Friday, September 19, 2014


A thousand pardons, Gentle Reader. I'm at the end of my rope and the knot is fraying. So please accept a grab-bag of interesting tidbits in place of the usual shrieking tirade.

1. The Scottish Independence Vote.

By now you're probably aware that the Scots voted 55% / 45% to remain united to England and Wales. What you might not know is the reason.

Bret Baier's Special Report conducted some street-level interviews in several Scottish cities to determine the attitudes of ordinary Scots toward independence. A substantial number of Scots opined that Scotland should remain within the United Kingdom because subsidies, national government funding for various programs, and assorted transfer payments from London to Scotland considerably exceed tax payments from Scotland to London -- in other words, so Scots could continue to live at the rest of the U.K.'s expense.

I was immediately reminded of the Quebec separatist movement of the Seventies. You may recall that Quebec was at one point a hotbed of secessionist sentiment. What ultimately derailed that movement was exactly the same influence -- except in that case, Ottawa was willing to see Quebec leave the Canadian union, but the Quebecois insisted that even once separation had occurred and Quebecois were no longer paying taxes to Ottawa, transfer payments from Ottawa must continue to flow into Quebec.

Cheeky, eh? Yet you'd find many persons here in America of a similar mind, which to a great extent explains Washington's determination to federalize every program and every position down to deputy assistant dog catchers.

2. What We Have Lost.

Fred Reed, as he so often does, reminds us that things were not always as they are today:

There was nothing special about the class of 1964, or about King George High, except for those of us who were in it. Our yearbook looked like ten thousand others across America, portraits with acne removed in the photo lab, the basket ball team exactly like everybody else’s, the cheerleaders conventionally glorious, conventional adolescent good-byes in ball-point pen—but without misspelling or bad grammar.

We, largely rural kids of the small-town South, represented without knowing it a culture, an approach to existence, and a devastating principle: You can’t impose decency, honesty, good behavior, or responsibility. They are in the culture, or they are not. If they are, you don't need laws, police, and supervision. If they are not, laws won't much help. And this is why the US is over, at least as the country we knew.
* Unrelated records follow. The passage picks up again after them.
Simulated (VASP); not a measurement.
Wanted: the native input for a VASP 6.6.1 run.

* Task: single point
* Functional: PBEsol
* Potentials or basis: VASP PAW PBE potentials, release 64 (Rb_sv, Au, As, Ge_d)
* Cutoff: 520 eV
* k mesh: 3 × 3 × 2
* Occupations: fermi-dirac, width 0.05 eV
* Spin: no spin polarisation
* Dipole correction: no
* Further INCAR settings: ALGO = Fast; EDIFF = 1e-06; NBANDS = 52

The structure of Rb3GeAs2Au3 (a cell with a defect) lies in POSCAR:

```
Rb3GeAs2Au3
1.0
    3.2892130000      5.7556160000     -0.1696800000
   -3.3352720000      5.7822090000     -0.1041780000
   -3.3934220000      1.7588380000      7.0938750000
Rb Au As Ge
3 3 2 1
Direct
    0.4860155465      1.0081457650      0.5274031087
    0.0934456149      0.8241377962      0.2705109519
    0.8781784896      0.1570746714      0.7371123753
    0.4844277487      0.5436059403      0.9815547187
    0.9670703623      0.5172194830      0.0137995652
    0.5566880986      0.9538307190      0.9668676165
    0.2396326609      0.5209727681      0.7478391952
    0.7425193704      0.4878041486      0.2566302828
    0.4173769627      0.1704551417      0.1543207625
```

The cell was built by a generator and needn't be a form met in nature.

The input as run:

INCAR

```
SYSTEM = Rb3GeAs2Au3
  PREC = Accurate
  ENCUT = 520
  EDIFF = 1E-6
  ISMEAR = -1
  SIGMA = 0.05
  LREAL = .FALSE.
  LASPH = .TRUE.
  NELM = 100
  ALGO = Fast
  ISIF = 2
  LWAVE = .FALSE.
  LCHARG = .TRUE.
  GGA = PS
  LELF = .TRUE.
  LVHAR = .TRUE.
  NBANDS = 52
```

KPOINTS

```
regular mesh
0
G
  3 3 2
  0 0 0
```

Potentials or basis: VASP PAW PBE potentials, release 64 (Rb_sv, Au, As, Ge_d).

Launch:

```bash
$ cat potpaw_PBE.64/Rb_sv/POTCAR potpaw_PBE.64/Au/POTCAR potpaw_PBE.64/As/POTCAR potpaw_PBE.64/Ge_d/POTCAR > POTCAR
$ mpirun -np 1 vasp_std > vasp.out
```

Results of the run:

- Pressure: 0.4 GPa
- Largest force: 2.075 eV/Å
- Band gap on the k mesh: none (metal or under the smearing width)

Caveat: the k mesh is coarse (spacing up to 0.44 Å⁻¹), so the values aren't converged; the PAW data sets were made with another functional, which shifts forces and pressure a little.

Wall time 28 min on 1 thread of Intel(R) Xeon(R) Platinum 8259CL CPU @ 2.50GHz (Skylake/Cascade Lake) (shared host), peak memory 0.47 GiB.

The names in the yearbook are just names: Sonny, Rosie, Butch, Kenny, Joyce, Cecil, Ricky, Kit. Just names. But. But, but, but. With any of these people you could leave your keys in the car—we did—or the front door unlocked—we did. We had one cop in the country, Jay Powell, a state trooper, and he had little to do. The high school did not have metal detectors or police patrolling the halls. We had none of the behavior that now makes these things necessary. It wasn’t in the culture. We could have raped, killed, robbed, fathered countless illegitimate children like barnyard animals. We didn’t.

It wasn’t in the culture.

I cannot do greater justice to this unsparingly incisive and supremely important essay than to say: Please read it all. Please!

3. And When You've Finished Fred's Essay... have this one to read:

A few years ago, when my husband and I lived in the Chicago area, we joined a Bible study group through our church. It was a nice, well-mannered, cordial collection of eight couples who met monthly for dinner and discussion. Upon reflection, our approach was a little unorthodox. After about five to 10 minutes of valiant attempts to stay on topic, we would inevitably drift into wild conversational territory light-years away from the Bible passage at hand. Did I mention we served wine with dinner?

One particularly memorable session, hosted at our house, involved my husband demanding an up-or-down vote on whether or not America was becoming “a fascist police state.” Some people laughed. A few looked horrified. I think I reached for more wine. But as I recall, two voters at that table shot their hands up, ramrod straight, smiles absent, within milliseconds.

I was reminded of the Great Presbyterian Fascist Police State Vote this week when I read the story of Kari Anne Roy, an Austin children’s book author whose recent run-in with Child Protective Services rivals a scene in a George Orwell novel. Roy reports that she let her 6-year-old play outside, by himself, within sight of her house. Within about 10 minutes, her doorbell rang: It was a woman she didn’t know, wearing sunglasses, with Roy’s son in tow. She was “returning” him to safety, served with a side dish of neighborly scorn.

I’ll interrupt this story to admit that I am a bit of a paranoid helicopter parent. I have not yet let my kids play outside alone. However, due to my vigilant training, I would hope that my kids would run screaming from a sunglass-faced stranger getting all up in their business. In this instance, Roy’s son might have been wise to do the same: That “helpful” neighbor ended up calling the police, who visited Roy that same day. Child Protective Services paid a visit the following week.

What unfolded then was a bit of a horror show: A CPS officer interviewed each of Roy’s children, alone. “She asked my 12-year-old if he had ever done drugs or alcohol. She asked my 8-year-old daughter if she had ever seen movies with people’s private parts, so my daughter, who didn’t know that things like that exist, does now,” Roy told Lenore Skenazy, who wrote about the incident at Reason. “Thank you, CPS.”

Read it from beginning to end, people. Reflect on it. Count up the number of things some intrusive neighbor might see you or your progeny doing, and thereby be moved to call Child Protective Services, the local Code Enforcement authorities, or the sheriff's department. Seriously! There'll be a test on many a sad case, to be administered by agents of the Omnipotent State.

And now to other tasks. I'll see you tomorrow, Gentle Reader. (The voices insist that it's time to clean the guns, inspect the deadfall traps, and check the fusing on the claymores. So soon! Amen, amen I say unto you, a paranoid's work is never done.)